Case ID: ad2d_203/html/0026-01.html
Source: Caselaw Access Project
Author: {"author": "", "license": "Public Domain", "url": "https://static.case.law/"}
Date Created: 2024-08-24T03:29:51.129683

New York Telephone Company, Appellant, v Gulf Oil Corporation et al., Respondents.
    [609 NYS2d 244]
   —Order of the Supreme Court, New York County (Carol H. Arber, J.), entered April 28, 1992, which denied plaintiffs motion for summary judgment pursuant to CPLR 3212, is unanimously reversed, on the law, and plaintiffs motion for summary judgment is granted as to liability, with costs and disbursements payable to plaintiff.

The plaintiff entered into a contract with defendant Gulf Oil Corporation by which Gulf (described as "seller” in the contract) was to provide gasoline to plaintiff (described as "customer”) at various locations in the metropolitan area. With respect to indemnity and seller’s obligation to provide insurance coverage, the contract provides, inter alia:

"indemnity
"(1) seller assumes full and complete liability for all injuries, or death of any persons, for damage to property, including the property of customer and for all claims, losses or expense resulting directly or indirectly from the performance of the service under this agreement whether caused by the negligence of seller or anyone acting on behalf of seller.
"(2) seller shall indemnify and save harmless customer its officers and employees from and against losses, claims, demands, payments, suits, actions, recoveries and judgments of every nature and description, out of or in any manner caused by the performance of any services or the providing of any materials under this agreement by seller of seller’s employees, agents or subcontractors.
"insurance requirements
"seller shall obtain and maintain during the period that this Agreement is in effect General Comprehensive Public Liability Insurance in the minimum amount of One Million Dollars ($1,000,000.00) CSL to protect itself and customer against any claims, demands, personal injuries (including death) or property damage arising out of the performance by seller under this Agreement”.
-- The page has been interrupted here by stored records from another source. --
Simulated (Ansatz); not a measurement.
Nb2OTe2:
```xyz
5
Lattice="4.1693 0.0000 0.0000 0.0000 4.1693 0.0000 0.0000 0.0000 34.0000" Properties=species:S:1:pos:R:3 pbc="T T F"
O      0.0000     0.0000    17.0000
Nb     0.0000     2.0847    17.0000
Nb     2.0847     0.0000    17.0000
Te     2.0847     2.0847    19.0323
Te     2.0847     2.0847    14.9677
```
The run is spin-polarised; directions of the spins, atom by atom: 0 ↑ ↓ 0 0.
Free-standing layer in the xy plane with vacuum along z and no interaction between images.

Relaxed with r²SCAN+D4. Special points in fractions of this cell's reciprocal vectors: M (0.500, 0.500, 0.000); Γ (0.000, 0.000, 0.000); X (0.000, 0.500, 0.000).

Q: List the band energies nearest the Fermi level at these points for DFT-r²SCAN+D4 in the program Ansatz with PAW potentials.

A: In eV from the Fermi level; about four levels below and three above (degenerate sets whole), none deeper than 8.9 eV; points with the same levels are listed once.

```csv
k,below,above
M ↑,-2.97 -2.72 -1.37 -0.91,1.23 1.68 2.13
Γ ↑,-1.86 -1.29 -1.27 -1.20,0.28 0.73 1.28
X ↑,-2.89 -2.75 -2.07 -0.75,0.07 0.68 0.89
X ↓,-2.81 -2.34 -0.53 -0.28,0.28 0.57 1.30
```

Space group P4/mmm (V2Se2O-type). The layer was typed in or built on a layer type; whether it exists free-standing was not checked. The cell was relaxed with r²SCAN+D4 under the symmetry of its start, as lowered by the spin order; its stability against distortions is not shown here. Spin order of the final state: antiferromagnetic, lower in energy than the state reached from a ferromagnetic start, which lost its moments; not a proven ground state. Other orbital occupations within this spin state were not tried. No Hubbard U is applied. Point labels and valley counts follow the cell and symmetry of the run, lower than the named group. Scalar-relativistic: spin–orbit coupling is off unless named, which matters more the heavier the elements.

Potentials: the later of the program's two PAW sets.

On December 5, 1986, an employee of Janus Petroleum, defendants’ agent for the purpose of delivering the fuel, made a delivery of 1000 gallons of gasoline to plaintiff’s garage in accord with the contract. It is not disputed that defendants’ agent pumped the gasoline into the incorrect receptacle in the sidewalk. There was an expert opinion submitted that the gasoline overflowed from the heating oil tank, spilled into the basement of the premises and ignited when the fumes came into contact with the heating equipment, causing extensive property damage.

The IAS Court held that the contract was ambiguous as to whether it was intended that the plaintiff be indemnified against its own negligence, and denied summary judgment.

It is now settled that a party may be indemnified against its own active negligence by contract provided that the "intention to indemnify can be clearly implied from the language and purposes of the entire agreement, and the surrounding facts and circumstances” (Margolin v New York Life Ins. Co., 32 NY2d 149, 153; Drzewinski v Atlantic Scaffold & Ladder Co., 70 NY2d 774).

A contract of indemnity need not explicitly state an intent that the undertaking extend to the indemnitee’s own negligent acts. Thus, in Levine v Shell Oil Co. (28 NY2d 205, 210), the Court of Appeals held that a contract whereby the third-party defendant agreed to indemnify the defendant oil company against " 'any and all claims, suits, loss, cost and liability on account of injury or death of persons * * * caused by or happening in connection with the premises,’ ” evinced an unmistakable intent that the indemnitee be indemnified against its own active negligence. The Court held that specific reference to the active negligence of the indemnitee was unnecessary (supra, at 211), as were talismanic phrases such as " 'of whatsoever kind or nature’ ” and " 'or otherwise’ ” (supra, at 212).

Here, the language employed could not be more expansive. The defendants "assume[d] full and complete liability for * * * all claims, losses or expense resulting directly or indirectly from the performance of the service under this agreement whether caused by the negligence of SELLER or anyone acting on behalf of SELLER. ” (Emphasis added.) We interpret the latter phrase as meaning that seller agrees to be liable whether or not it or its agents are negligent.

Even assuming, arguendo, that it means the seller is liable for losses resulting from its work under the contract where the seller or its agents are negligent, it does not manifest an intent that liability be limited to occurrences where the event is caused by seller’s sole negligence. In other words, the negligence of the seller will render it liable, even if the negligence of others contributed to the occurrence.

Finally, the subsequent clause contains the explicit undertaking to indemnify. It is not limited in any way to seller’s negligence, but expansively provides that plaintiff will be held harmless against losses "of every nature and description, out of or in any manner caused by the performance” (emphasis added) of the agreement by seller or its agents. There is no indication that the undertaking to indemnify does not extend to all possible contingencies, including occurrences caused in part by plaintiff’s negligence. Concur — Rosenberger, J. P., Ross, Asch, Rubin and Tom, JJ.